Sam Bousfield, CEO of Samson Motors and designer of the Switchblade flying sports car, recently unveiled the latest advances in the company’s multi-year program to establish a viable flying car.
“The idea of landing at an airport, pushing a button to stow wings and tail, and drive to your destination not only brings us new-found freedoms, but by protecting the flying surfaces on the ground, you gain a much more viable mode of transportation,” said Bousfield.
The company recently tested the wing swing mechanism for the Switchblade at its facility in Central Oregon.
“It performed exactly as designed, with correct angles and wing locations at each end of the swing,” he said.
The mechanism is composed of two hinged beams, connected to a wing on one end, and the vehicle body on the other. Two sets of beams are used – one for each wing. The two wings are to be pushed out or pulled in by an electric motor underneath the vehicle.
For driving, the wings are stowed in the belly of the vehicle behind protective clam shell doors.
“The unique design of this system allows both wings and beams to swing and fold tightly together for storage, but when extended, the hinged beams take on the exact position and shape needed to give strength for wing support,” Bousfield explained.
Typically, flying car designs have had the tail or wing — or both — exposed during ground use, or worst yet, left at the airport.
“I think the main reason this idea hasn’t taken hold has been that it just isn’t comfortable for people to have their life depend on a wing or tail that is left in a parking lot while they eat dinner or lunch,” posed Bousfield. “Who knows what could have happened to it by the time you return.”

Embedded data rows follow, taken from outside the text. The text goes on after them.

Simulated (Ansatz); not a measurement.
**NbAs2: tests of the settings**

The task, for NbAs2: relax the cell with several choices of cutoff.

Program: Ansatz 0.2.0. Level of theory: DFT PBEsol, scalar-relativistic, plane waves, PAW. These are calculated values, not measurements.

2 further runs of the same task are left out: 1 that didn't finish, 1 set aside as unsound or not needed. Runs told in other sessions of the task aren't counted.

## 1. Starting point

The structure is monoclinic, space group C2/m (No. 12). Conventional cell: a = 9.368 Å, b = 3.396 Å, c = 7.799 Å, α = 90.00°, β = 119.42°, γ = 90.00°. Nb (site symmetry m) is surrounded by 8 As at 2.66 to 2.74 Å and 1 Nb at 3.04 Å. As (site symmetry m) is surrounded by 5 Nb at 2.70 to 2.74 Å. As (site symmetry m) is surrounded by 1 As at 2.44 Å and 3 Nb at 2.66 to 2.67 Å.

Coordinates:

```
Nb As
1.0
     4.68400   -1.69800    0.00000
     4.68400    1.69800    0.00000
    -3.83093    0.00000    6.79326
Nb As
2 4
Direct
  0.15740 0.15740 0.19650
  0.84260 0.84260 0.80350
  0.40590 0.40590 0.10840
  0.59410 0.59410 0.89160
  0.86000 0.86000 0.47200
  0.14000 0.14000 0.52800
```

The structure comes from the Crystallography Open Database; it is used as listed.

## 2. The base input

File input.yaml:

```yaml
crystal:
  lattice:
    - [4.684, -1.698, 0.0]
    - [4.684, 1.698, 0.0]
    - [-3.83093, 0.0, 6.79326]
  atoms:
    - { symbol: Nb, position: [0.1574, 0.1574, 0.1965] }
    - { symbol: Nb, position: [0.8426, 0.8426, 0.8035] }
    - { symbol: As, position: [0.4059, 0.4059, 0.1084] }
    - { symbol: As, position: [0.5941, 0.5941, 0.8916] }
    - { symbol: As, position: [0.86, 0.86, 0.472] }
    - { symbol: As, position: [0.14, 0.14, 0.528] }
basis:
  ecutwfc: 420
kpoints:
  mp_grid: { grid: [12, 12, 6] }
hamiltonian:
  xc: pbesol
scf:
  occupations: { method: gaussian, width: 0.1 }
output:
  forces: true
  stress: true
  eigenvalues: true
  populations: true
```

The Switchblade features a ducted fan (similar to a jet engine) for propulsion.
“We designed the Switchblade from the viewpoint of what type of configuration would provide high performance on the ground, as well as high performance in the air,” he said.
Bousfield claims to have achieved better acceleration than a V8 powered Jaguar, and to have outperformed every vehicle in the Road & Track standard slalom test (in their wheel base).
“We are longer than a mid-sized car, and the front and rear wheels are far apart to allow the wing to be stowed between them. We also have three wheels, rather than four,” he said. “That being said, we still outperformed everything in our wheelbase that has ever been tested by Road & Track. And I’m not a professional race car driver.”
Bousfield, an inventor and architect, and his team have been developing his flying car concept for nearly eight years with the help of engineering firm DAR Corp of Lawrence, Kansas, Composite Approach in Bend, Oregon, and the Kirsten wind tunnel at the University of Washington, Seattle.
The last two years were spent in Central Oregon where there is a significant amount of composite aircraft production already ongoing. The flying car uses carbon fiber, which is stronger than steel, yet weighs less than aluminum for a given part. One 10-foot wing of the Switchblade weighs less than 54 pounds before being attached to the wing swing mechanism, and even after the wing swing is included, the total weight is still less than traditional sheet metal aircraft construction, he noted.
“This is one key reason we feel we will succeed, as the current materials technologies have allowed us to make structural parts much lighter than before, so that there is now additional weight available for the systems required in driving mode,” he said. “We feel that a new era in transportation is just opening up. It is not just a change, it is a true evolution.”